To Keep Up With Growth, Wake County Considers Closing, Moving Fire Stations
Posted February 2, 2004 10:23 a.m. EST
RALEIGH, N.C. — Wake County firefighters are worried about a new study that suggests closing several fire stations. New ones also would be added.
It is a controversial topic that has the county looking ahead.
According to projections, 1 million people will live in Wake County by 2018. Wondering whether emergency services can keep up, the county paid a consultant $140,000 for advice.
Most of that money went toward studying fire stations.
"The consultants were asked to identify the best locations for fire stations in the county," said John Rukavina, director of public safety for Wake County, "so people could get the best service."
The study recommends closing seven fire stations, building eight new ones and moving four others.
The basis for the study is to troubleshoot for the rural areas that are expected to become more suburban and for the suburban areas that are expected to become more urban.
"We can't stop change, but we want it to benefit the citizens of Wake County," said Scott Harris, Western Wake Fire Chief.
When asked if this proposal would benefit Wake County, Harris said: "My answer right now would be 'no.'"
Harris said he worries the county may move too fast.
"Both stations I have, as the study recommends, would be closed," he said.
Closed with the recommendation that nearby Raleigh or Cary would pick up Western Wake's calls -- a span of eight miles on Interstate 40.
Harris said no one knows if Raleigh or Cary are interested, or if the transition could be made by next year, when the study suggests closing Harris' two stations.

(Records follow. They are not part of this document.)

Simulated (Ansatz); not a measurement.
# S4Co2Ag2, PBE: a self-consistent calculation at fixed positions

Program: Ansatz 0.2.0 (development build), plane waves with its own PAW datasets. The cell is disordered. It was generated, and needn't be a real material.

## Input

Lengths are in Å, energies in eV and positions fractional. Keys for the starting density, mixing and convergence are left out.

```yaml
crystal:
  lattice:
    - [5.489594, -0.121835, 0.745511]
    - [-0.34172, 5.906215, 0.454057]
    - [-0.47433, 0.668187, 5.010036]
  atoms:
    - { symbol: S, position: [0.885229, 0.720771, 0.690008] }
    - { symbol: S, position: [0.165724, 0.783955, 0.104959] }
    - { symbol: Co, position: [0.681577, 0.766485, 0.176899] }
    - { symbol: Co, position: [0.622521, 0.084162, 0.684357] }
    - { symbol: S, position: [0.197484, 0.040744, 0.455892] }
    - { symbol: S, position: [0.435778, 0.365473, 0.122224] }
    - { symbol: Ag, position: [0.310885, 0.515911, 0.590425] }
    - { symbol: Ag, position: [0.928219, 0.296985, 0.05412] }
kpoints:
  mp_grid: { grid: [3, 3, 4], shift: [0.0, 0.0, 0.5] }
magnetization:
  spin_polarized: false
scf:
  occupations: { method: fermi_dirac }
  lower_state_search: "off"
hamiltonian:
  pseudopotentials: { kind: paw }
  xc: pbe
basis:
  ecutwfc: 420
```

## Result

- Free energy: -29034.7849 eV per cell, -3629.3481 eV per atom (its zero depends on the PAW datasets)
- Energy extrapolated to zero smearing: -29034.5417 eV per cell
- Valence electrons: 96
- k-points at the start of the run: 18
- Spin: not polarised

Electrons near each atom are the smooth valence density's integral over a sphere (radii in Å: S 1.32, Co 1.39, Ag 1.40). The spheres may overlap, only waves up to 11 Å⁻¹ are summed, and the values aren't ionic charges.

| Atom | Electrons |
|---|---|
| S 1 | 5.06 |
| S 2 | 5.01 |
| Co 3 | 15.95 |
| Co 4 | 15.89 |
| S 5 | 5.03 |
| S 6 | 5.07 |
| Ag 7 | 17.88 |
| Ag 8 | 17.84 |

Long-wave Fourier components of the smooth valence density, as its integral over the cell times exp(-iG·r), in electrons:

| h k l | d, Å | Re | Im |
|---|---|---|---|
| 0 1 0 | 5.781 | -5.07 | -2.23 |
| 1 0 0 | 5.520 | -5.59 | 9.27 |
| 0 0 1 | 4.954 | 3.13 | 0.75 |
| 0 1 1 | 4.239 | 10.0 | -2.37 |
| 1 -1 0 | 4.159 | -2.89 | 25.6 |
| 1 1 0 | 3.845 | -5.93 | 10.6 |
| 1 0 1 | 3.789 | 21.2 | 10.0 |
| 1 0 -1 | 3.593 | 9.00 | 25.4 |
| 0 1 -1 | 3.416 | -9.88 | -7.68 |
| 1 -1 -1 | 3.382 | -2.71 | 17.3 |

"Longer-term, I think these are going to be difficult decisions that the Wake County Board will have to balance with what exists today and what's needed for tomorrow," Rukavina said.
By 2018, that may mean juggling emergency crews to serve a million people here.
The consultant firm, TriData of Virginia, originally was set to present its study to the commission Feb. 16. Instead, the company first will try to answer some of the questions posed by Harris and the Wake County Fire Commission.